With the support from West Island Community Shares, Blanchard says West Island Association for the Intellectually Handicapped gave her hope when she felt she had none




By Rhonda Massad


Exclusive handbags were the theme of the latest West Island Community Shares (WICS) fundraiser. More than 100 women gathered at Marlowe’s restaurant in Pointe Claire, to battle each other in the silent auction. 

There was something for all budgets. 

Handbags for as little as $10 were available on a first come first served basis to be purchased out of the auction environment. The auction itself offered up some designer bags as well as some no name purses, prices started at $20. One authentic Louis Vuitton went as high as $290.

Local firefighters were on hand to sell raffle tickets for several prizes such as spa treatments at Lyn Giroux, a limousine ride and dinner for two at Avocado Sushi in Pointe Claire. 

Carloline Tison, executive director of WICS explained how the charity fundraisers like this one impact the lives of more than 40,000 people on the West Island through local community groups. The average community group receives close to $35,000 in support from WICS. 

Suzanne Blanchard, a local mother of two gave a touching speech on how she has been helped by the West Island Association for the Intellectually Handicapped (WIAIH) which receives funding from WICS.

Blanchard’s children were impacted by a developmental delay when they were close to two years old. She spoke of her son Noah who suddenly stopped speaking, playing and interacting with others suddenly without warning. Her family was devastated and feeling without hope when a friend recommended she attend a support group meeting at WIAIH. 

She did and it changed her family’s life. Noah began the Pat Robertson Developmental Center preschool program, a division of WIAIH, that specializes in children with special needs. 

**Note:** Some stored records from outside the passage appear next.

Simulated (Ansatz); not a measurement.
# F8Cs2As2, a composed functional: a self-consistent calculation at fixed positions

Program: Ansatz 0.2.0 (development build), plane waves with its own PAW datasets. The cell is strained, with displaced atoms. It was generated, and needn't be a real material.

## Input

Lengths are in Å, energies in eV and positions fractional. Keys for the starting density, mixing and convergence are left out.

“The women at the WIAIH received me at the very first group meeting like I was their sister,” Blanchard explained, “when I was destroyed and hopeless, they gave me hope. They were there for my family, they gave me a shoulder to cry on, they gave us tools and advice but most importantly hope.”

June 18, the day after the event, marked Noah’s graduation from preschool. 

“When he started to speak they were there, when he was potty trained, they were there, when he started to play with children again, they were there. Hope grew from that first day,” she told a silent crowd, “he is an amazing boy. I just want to thank you.”